Alejandro: It makes sense. Mike, if you were to go to sleep tonight and you were to wake up in five years, and you wake up in a world where the vision is fully realized of Figure, what would that look like?
Mike Cagney: Figure will be a great financial platform, and hopefully, it’s a ubiquitous household name as a financial solutions provider. I think what we really want is to see blockchain become ubiquitous within the financial ecosystem. What we realize on the blockchain is, part of the value is disintermediating the existing run seeking, the custodians, the administrators, the trustees. Part of it is introducing efficiency to your own operation. So, reduction of staffing expense and timing and delivery. Part of it is creating new product opportunities that weren’t possible before blockchain. For example, we’re doing a transaction in Asia where a lender’s taking Indonesian auto loans into a Singapore SPV and creating fractionalized ownership interest and selling them through their wealth channel in another country. You just wouldn’t be able to do that without blockchain. So, I’d love to see in five years, rather than people saying, “I’m blockchain-enabled, or I’m leveraging blockchain.” I’d like to see it used as ubiquitous as the internet. No one today says, “I’m an internet company.” It’s just a de facto given. I know it’s a short span, five years, but I’d love to see the adoption happen that fast.

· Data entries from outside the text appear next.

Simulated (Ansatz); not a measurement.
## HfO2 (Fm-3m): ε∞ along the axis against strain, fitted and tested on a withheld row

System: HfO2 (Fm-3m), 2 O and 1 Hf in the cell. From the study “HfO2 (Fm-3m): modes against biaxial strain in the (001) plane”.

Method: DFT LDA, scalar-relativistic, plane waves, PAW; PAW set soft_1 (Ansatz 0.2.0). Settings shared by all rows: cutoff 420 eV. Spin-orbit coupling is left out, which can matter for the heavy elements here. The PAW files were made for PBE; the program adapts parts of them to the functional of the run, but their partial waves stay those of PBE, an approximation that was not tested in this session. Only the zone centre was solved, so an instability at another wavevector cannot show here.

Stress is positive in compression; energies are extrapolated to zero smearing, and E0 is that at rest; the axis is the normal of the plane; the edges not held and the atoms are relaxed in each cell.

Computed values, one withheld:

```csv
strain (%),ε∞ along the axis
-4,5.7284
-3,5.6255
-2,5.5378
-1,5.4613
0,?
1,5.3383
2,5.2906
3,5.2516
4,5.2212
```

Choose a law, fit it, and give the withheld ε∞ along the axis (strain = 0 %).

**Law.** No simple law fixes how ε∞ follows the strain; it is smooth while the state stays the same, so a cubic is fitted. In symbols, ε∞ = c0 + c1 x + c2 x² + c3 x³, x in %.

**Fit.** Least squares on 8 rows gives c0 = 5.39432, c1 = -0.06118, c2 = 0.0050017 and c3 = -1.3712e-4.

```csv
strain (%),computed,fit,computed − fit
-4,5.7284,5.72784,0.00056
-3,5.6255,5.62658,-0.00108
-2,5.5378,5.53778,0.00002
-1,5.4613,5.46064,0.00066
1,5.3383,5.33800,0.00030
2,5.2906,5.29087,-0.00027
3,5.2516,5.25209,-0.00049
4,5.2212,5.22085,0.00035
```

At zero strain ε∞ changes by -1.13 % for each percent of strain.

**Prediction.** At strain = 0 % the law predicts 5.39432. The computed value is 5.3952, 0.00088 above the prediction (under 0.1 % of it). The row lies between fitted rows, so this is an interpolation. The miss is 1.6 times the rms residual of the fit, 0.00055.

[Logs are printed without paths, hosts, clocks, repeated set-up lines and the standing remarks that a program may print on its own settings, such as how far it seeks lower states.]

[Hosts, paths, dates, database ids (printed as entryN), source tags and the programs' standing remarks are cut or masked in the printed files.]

Alejandro: One of the questions that I typically ask the guests that we have on the show, Mike, is if you had the opportunity to go back in time and have a chat with that younger self before launching a business, where you had the opportunity to give that younger self one piece of business advice knowing what you know now, what would that be and why?
Mike Cagney: It would be a challenging conversation because much-younger Mike was a jackass, so I don’t know if much-younger Mike would listen to older, seasoned, wise Mike. I think there’s a wealth of learnings that I’ve had the opportunity to experience. I’m very appreciative that I’ve had that opportunity and continue to have opportunities. I think probably the most important thing I would try to impress on younger me is the importance of building the right culture within an organization and hiring to culture, not to ability. I’ve seen the benefit of that at Figure. I’ve seen what happens when everyone’s rowing in the same direction, and you have an organization that rallies behind itself. It’s just a huge impact. That’s probably the single, most important piece of advice I’d deliver. Whether I’d listen to it or not as younger me, I don’t know, but I’d certainly deliver it.
Alejandro: Really cool. For the folks that are listening, Mike, what is the best way for them to reach out and say hi?
Mike Cagney: On LinkedIn, Twitter, either one.
Alejandro: Amazing. Well, Mike, thank you so much for being on the DealMakers show today.
Mike Cagney: Great. Thanks for having me.